Linux Init (Early Boot)

Linux configuration is split into two major steps: Early-Boot and everything else.

During early boot, Linux sets up immutable resources (such as numa nodes), while later operations include things like driver probe and memory hotplug. Linux may read EFI and ACPI information throughout this process to configure logical representations of the devices.

During Linux Early Boot stage (functions in the kernel that have the __init decorator), the system takes the resources created by EFI/BIOS (ACPI tables) and turns them into resources that the kernel can consume.

BIOS, Build and Boot Options

There are 4 pre-boot options that need to be considered during kernel build which dictate how memory will be managed by Linux during early boot.

  • EFI_MEMORY_SP

    • BIOS/EFI Option that dictates whether memory is SystemRAM or Specific Purpose. Specific Purpose memory will be deferred to drivers to manage - and not immediately exposed as system RAM.

  • CONFIG_EFI_SOFT_RESERVE

    • Linux Build config option that dictates whether the kernel supports Specific Purpose memory.

  • CONFIG_MHP_DEFAULT_ONLINE_TYPE

    • Linux Build config that dictates whether and how Specific Purpose memory converted to a dax device should be managed (left as DAX or onlined as SystemRAM in ZONE_NORMAL or ZONE_MOVABLE).

  • nosoftreserve

    • Linux kernel boot option that dictates whether Soft Reserve should be supported. Similar to CONFIG_EFI_SOFT_RESERVE.

Memory Map Creation

While the kernel parses the EFI memory map, if Specific Purpose memory is supported and detected, it will set this region aside as SOFT_RESERVED.

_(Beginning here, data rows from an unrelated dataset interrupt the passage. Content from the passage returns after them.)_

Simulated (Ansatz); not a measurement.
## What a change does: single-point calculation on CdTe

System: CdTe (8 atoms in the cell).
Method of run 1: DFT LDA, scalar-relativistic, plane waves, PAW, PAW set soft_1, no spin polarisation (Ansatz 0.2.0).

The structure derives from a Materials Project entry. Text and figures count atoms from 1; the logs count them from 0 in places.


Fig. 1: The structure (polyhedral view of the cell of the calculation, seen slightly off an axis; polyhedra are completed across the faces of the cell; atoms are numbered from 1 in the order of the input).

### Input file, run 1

If EFI_MEMORY_SP=0, CONFIG_EFI_SOFT_RESERVE=n, or nosoftreserve=y - Linux will default a CXL device memory region to SystemRAM. This will expose the memory to the kernel page allocator in ZONE_NORMAL, making it available for use for most allocations (including struct page and page tables).

If Specific Purpose is set and supported, CONFIG_MHP_DEFAULT_ONLINE_TYPE_* dictates whether the memory is onlined by default (_OFFLINE or _ONLINE_*), and if online which zone to online this memory to by default (_NORMAL or _MOVABLE).

If placed in ZONE_MOVABLE, the memory will not be available for most kernel allocations (such as struct page or page tables). This may significant impact performance depending on the memory capacity of the system.

NUMA Node Reservation

Linux refers to the proximity domains (PXM) defined in the SRAT to create NUMA nodes in acpi_numa_init. Typically, there is a 1:1 relation between PXM and NUMA node IDs.

The SRAT is the only ACPI defined way of defining Proximity Domains. Linux chooses to, at most, map those 1:1 with NUMA nodes. CEDT adds a description of SPA ranges which Linux may map to one or more NUMA nodes.

If there are CXL ranges in the CFMWS but not in SRAT, then a fake PXM is created (as of v6.15). In the future, Linux may reject CFMWS not described by SRAT due to the ambiguity of proximity domain association.

It is important to note that NUMA node creation cannot be done at runtime. All possible NUMA nodes are identified at __init time, more specifically during mm_init. The CEDT and SRAT must contain sufficient PXM data for Linux to identify NUMA nodes their associated memory regions.

The relevant code exists in: linux/drivers/acpi/numa/srat.c.

See Example Platform Configurations for more info.

Memory Tiers Creation

Memory tiers are a collection of NUMA nodes grouped by performance characteristics. During __init, Linux initializes the system with a default memory tier that contains all nodes marked N_MEMORY.

memory_tier_init is called at boot for all nodes with memory online by default. memory_tier_late_init is called during late-init for nodes setup during driver configuration.

Nodes are only marked N_MEMORY if they have online memory.

Tier membership can be inspected in

/sys/devices/virtual/memory_tiering/memory_tierN/nodelist
0-1

If nodes are grouped which have clear difference in performance, check the HMAT and CDAT information for the CXL nodes. All nodes default to the DRAM tier, unless HMAT/CDAT information is reported to the memory_tier component via access_coordinates.

For more, see CXL access coordinates documentation.

Contiguous Memory Allocation

The contiguous memory allocator (CMA) enables reservation of contiguous memory regions on NUMA nodes during early boot. However, CMA cannot reserve memory on NUMA nodes that are not online during early boot.

void __init hugetlb_cma_reserve(int order) {
  if (!node_online(nid))
    /* do not allow reservations */
}

This means if users intend to defer management of CXL memory to the driver, CMA cannot be used to guarantee huge page allocations. If enabling CXL memory as SystemRAM in ZONE_NORMAL during early boot, CMA reservations per-node can be made with the cma_pernuma or numa_cma kernel command line parameters.